The Prime Minister had been in touch with many of his colleagues both following his initial talk with Mr Thorpe and the later telephone conversation. They had increasingly come to the view that an arrangement for Liberal support would be insufficient given the measures which would have to be taken to restore the economy. A coalition seemed the only possibility, but on electoral reform they had not felt able either to commit themselves on what they would recommend or still less to what a Speaker’s Conference might decide. They were not therefore in a position to deliver on the matter which was most important to Liberal thinking. The most that might be contemplated was to acknowledge the strength of Liberal views, to offer the setting up of a Speaker’s Conference as a matter of urgency and to say that they would thereafter ask Parliament on a free vote to decide upon the Conference’s recommendations. He had therefore seen Mr Thorpe a second time at 10.30pm on Sunday evening. He had explained the position to him and had said that he would try to let him have the Cabinet’s view before the Liberals’ own Parliamentary Party meeting at 11.00am that morning. He had said that he personally felt that coalition was essential and that the most that could be offered on electoral reform was a Speaker’s Conference. Indeed he had stressed that he could not honourably undertake to deliver more than this. Mr Thorpe had repeated that he could not enter a coalition at this stage although many in his Party wanted an arrangement with the Conservatives. The offer of a Speaker’s Conference would however be insufficient to secure this and as a minimum the Liberals would expect a statement by the Government that they regarded some change in the electoral arrangements as necessary. Mr Thorpe had also said that Mr Wilson also wished to see him but that he would take the same line with him over electoral reform.

THE SECRETARY OF STATE FOR ENERGY said that he had seen Lord Byers who felt strongly that a coalition would be the end of the Liberal Party. He favoured an arrangement with the Government with proportional representation as the price, but felt that the Liberal Party might not be prepared to go as far even as this.

THE SECRETARY OF STATE FOR EMPLOYMENT said that the Pay Board report on miners’ relativities had now been received although he had not yet read it personally. It offered big increases in miners’ pay which the Liberals would certainly support: but it was now questionable whether the miners would accept it from a minority Government with Liberal support only. This was a further factor to be taken into account in considering the alternatives of Liberal support or coalition. Indeed the latter might in any case be necessary to bind the Liberals to a settlement not in excess of that proposed by the Pay Board.

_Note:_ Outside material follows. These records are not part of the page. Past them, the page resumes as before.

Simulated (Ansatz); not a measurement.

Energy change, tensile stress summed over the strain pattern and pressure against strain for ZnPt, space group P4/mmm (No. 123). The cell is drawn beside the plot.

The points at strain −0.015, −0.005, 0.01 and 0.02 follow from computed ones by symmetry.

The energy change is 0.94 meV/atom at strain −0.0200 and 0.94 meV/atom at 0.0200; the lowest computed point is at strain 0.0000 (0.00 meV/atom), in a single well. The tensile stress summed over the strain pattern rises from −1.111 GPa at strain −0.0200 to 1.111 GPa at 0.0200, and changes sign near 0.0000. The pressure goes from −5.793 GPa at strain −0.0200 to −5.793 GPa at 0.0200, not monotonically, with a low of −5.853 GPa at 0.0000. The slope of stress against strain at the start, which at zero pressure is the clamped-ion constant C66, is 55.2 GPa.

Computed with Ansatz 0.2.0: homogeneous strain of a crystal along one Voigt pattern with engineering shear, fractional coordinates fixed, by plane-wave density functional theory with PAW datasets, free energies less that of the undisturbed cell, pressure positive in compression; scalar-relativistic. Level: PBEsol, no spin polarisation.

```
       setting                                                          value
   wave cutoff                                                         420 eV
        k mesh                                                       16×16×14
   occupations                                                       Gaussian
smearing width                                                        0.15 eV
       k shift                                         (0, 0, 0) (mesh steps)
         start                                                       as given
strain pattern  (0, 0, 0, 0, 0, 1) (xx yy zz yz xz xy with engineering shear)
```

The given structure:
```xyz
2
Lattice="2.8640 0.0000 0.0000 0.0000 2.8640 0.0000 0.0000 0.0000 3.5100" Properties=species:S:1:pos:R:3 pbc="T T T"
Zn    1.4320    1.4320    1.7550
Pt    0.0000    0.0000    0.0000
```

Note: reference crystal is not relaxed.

In discussion there was general agreement that the matter now needed to be brought to a head urgently both from the national and Party points of view. There had been widespread support within the Conservative Party for the approach to the Liberals but the Government’s backbench supporters were increasingly worried by talk of a deal with the Liberals over proportional representation and were unlikely to support any action leading towards that end. An arrangement with the Liberals would in any case be insufficiently stable, and Mr Thorpe seemed to be asking too much and offering too little. There was no possibility of an arrangement with the Ulster Unionists who would seek to undermine the Sunningdale agreement, or with the Scottish nationalists who were left-wing and opposed to the Government’s European policies: and a decision to face Parliament without guaranteed support to provide an overall majority would seem to many to be a discreditable attempt to hold on to power and would exacerbate relations with the trades unions. At some stage the political and economic situation of the country might dictate a Grand Coalition between the Labour and Conservative Parties but talk of this was premature. It had been right to make an approach to the Leader of the Liberal Party but it was now clear that an offer of general support by that Party would not provide the stability necessary for the Government to remain in office. Unless therefore the Liberal Party was prepared to enter a coalition without a commitment to legislation on electoral reform in the new Parliament – and this seemed very unlikely in the light of Lord Byers’ remarks – there seemed no alternative to the Prime Minister tendering his resignation to The Queen and advising her to ask the Leader of the Labour Party to form an Administration.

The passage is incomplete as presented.